Founded by Marcia Moze in January 1957, the Caribbean School of Dancing Ltd (CSD) is celebrating it’s 60th anniversary this year.
As a gift to the school, its alumni association came together to put on a show with the revenue going directly to the school.
Bridgette Wilson, 31, principal of CSD said before she became principal on October 2 she contacted the rest of CSD’s Alumni Association, Lisa Beharry, Shari Rhyner, Nicola Johnston, Cretia Lewis, and Katherine Carrera to find out if they were interested in putting on a show.
“We’ve been in this building since 1972 and it needs a lot of work, so all proceeds would go to fixing this very old building.”
She said many former students such as Heather Henderson-Gordon, Noble Douglas, and Sonja Dumas kept dance moving forward locally.
“We have a lot of alumni who have made it internationally, either dancing with big companies or helping run notable dance companies. But in my opinion, they have constantly been recognised by the school and by the country but we don’t always pay attention to the people who have graduated and are doing something to help the local dance community.”
The association decided to highlight some of these local contributors in the show titled Celebrating 60 Years. The show will include ballet, tap, and a mix of contemporary/ modern dance performed by alumni, senior members of the of the school, and Metamorphosis Dance Company. The performances will be choreographed by Cretia Lewis, LaShaun Prescott, Jillene Forde, Aviance Bain, Dumas, and Wilson.
“Different people are bringing the creative style they have perfected over their years... I don’t think anybody who has come out of Trinidad does anything that does not have a Caribbean flavour to it.”
The show is scheduled for November 25 and 26 at The Little Carib Theatre, starting at 7.30 pm. On the first evening there will be a gala opening with a brief awards ceremony paying tribute to the teachers who dedicated their careers to the school, and a post-performance reception.
“We just wanted to recognise them and thank all the people who have been with the school for so long.
We want to show them that we do appreciate what they have done for the school and make them a little more confident that we are capable of running the school for 60 more years.”

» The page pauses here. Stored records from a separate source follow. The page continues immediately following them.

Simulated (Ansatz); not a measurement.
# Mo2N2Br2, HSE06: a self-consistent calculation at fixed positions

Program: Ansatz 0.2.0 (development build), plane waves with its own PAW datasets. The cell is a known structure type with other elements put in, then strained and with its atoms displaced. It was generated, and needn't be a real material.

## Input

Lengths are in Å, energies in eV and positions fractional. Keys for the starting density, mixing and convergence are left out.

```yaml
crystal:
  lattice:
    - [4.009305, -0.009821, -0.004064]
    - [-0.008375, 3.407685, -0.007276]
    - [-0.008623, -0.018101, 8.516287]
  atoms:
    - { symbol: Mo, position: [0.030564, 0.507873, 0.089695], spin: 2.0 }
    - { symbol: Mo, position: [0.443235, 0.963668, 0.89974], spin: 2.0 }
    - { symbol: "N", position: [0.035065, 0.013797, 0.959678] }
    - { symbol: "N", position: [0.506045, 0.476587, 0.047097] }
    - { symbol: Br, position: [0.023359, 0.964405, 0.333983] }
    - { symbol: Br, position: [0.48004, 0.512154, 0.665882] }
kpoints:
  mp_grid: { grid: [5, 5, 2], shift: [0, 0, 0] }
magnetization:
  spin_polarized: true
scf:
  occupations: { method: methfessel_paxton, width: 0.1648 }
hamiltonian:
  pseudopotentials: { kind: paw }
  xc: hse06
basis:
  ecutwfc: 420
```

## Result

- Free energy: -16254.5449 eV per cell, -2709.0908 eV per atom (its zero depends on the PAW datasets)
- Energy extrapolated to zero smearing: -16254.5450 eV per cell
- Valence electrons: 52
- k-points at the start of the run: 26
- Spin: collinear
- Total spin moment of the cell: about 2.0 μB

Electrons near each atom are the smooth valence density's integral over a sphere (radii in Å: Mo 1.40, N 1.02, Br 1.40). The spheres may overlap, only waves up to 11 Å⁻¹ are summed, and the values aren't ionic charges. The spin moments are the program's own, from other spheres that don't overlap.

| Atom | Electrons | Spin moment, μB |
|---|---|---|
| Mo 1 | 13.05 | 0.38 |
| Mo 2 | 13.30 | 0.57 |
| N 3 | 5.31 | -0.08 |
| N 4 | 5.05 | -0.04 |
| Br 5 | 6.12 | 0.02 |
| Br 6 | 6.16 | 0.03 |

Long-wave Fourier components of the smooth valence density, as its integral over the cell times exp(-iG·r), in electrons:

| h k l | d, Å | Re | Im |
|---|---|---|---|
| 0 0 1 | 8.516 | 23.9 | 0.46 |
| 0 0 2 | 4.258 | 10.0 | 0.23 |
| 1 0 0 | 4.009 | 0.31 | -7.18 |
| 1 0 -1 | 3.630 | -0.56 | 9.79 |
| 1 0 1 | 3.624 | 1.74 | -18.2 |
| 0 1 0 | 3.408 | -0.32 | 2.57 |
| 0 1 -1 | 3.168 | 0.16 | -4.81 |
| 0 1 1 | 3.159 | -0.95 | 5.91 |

Among those to be recognised are Patricia Roe, who recently retired after 50 years at CSD; Joanne Decle, outgoing principal and the school’s first ballet teacher who had been with CSD for 45 years; and the school’s continued production of people who go on to have successful careers in dance. Wilson said the school had gone through several challenges and changes over the years, including the death of former principal, Claudia Applewhaite, and the school’s boutique owner.
Wilson recalled the time a friend told her that her parents were wasting money to send her to study dance when she decided she wanted to pursue it at tertiary level.
“Seeing that so many of us have gone through that attitude of other people telling us what we can not do, I want to say it is possible. You just have to be very committed and very determined because it is both physically and emotionally exhausting. But it is extremely fulfilling and a great feeling when you when you see the results.”
One of these results was becoming the principal of CSD, which was a goal of hers, which at the time was much further in her future.
Wilson said she started dancing with the CSD in “nursery school” and, when she got older, continued on to Metamorphosis. She left TT in 2005 to pursue a Bachelors of Fine Arts in Dance at York University in Toronto, and on her return she became involved in teaching and choreographing with Metamorphosis.
In 2016, she went to London to do her Masters of Arts in Choreography at Trinity Laban Conservatoire of Music and Dance and returned to her position of rehearsals director of Metamorphosis in September.
She said all the teachers at the school had always been supportive and encouraging of her career, but she did not think any of them wanted the responsibility when former principal Applewhaite passed away, so she offered her services. Referring to dance in TT, she said the local the dance community was trying different ways to reach beyond the usual audience, including outreach programmes and workshops.
“I would like to see the National Dance Association help more in terms of how we as a group of dancers get into other communities to get them more involved in dance, possibly giving free workshops or offering scholarships to talented persons who can’t afford to attend dance schools.”
She said although dance had come a long way in the years she had been part of the community, she still believes it has a long way to go. She said the dance community needs to continue to work together to make a bigger impact on the country.